The Beta version of Google+ was launched only a few weeks ago and already seems to be enjoying considerable success. 10 to 20 million people have subscribed to the new Google social network although the site has been overloaded several times and you can only subscribe if you receive an invitation from a an existing member. Many analysts are watching this phenomenon closely for two reasons: firstly, to evaluate the importance of innovations from Google and secondly to see if Google is in a position to compete with Facebook.

Google+ is made for businesses

Although initial feedback is glowing, many experts believe that Google+ is not really tailored to the general public. In fact, the way Google+ works is, at times, too complex for the ‘average’ user. This will dissuade them from leaving a network such as Facebook which meets the majority of their needs. In fact, Google+ has many applications that could be exploited for professional use:

  • ‘Circles’ targets client relations and therefore marketing,
  • ‘Hangouts’ offers conference calls which are particularly easy to use,
  • ‘Sparks’ enables you to search by theme.

By adding other Google functionalities (Gmail, Spreadsheets, etc.), we can see that in the future Google+ will be a major player in social networks for businesses, able to develop businesses both in terms of relationships with partners (B2B) as well as internally.
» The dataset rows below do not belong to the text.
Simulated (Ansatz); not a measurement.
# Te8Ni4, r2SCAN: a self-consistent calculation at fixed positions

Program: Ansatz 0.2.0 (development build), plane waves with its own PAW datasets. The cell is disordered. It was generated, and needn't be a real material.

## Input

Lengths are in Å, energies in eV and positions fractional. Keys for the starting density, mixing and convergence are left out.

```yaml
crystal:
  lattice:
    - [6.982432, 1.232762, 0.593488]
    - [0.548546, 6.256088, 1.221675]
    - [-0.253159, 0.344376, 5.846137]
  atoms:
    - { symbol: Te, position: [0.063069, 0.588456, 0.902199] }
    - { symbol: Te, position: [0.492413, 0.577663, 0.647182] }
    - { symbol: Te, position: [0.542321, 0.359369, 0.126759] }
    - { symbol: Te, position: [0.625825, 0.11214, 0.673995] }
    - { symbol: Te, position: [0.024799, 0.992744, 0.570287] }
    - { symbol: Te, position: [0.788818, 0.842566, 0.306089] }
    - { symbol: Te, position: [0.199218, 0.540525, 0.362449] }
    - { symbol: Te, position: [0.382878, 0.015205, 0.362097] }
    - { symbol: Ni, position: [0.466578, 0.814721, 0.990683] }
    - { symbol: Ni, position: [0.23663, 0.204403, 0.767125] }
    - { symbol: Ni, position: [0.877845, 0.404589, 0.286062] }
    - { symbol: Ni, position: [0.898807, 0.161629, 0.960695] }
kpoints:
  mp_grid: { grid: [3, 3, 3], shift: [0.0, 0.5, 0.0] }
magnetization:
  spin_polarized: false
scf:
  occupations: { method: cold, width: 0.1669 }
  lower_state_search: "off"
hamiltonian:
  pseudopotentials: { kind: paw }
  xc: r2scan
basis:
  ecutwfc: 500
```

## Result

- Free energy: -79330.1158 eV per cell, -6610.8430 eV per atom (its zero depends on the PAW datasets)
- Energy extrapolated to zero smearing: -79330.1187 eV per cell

Possible benefits for Offshoring

Such a social network for businesses could benefit Offshoring companies in particular. For example, several years ago the reluctance towards externalisation focussed around the distance between the client and the service provider, but the phenomenon of Cloud Computing redefined the concept of distance. Today, geographical location is no longer the main issue, rather a company’s presence on certain types of networks. Google+ therefore allows businesses like Officience to share their data more easily and quickly and to enhance their proximity to their clients.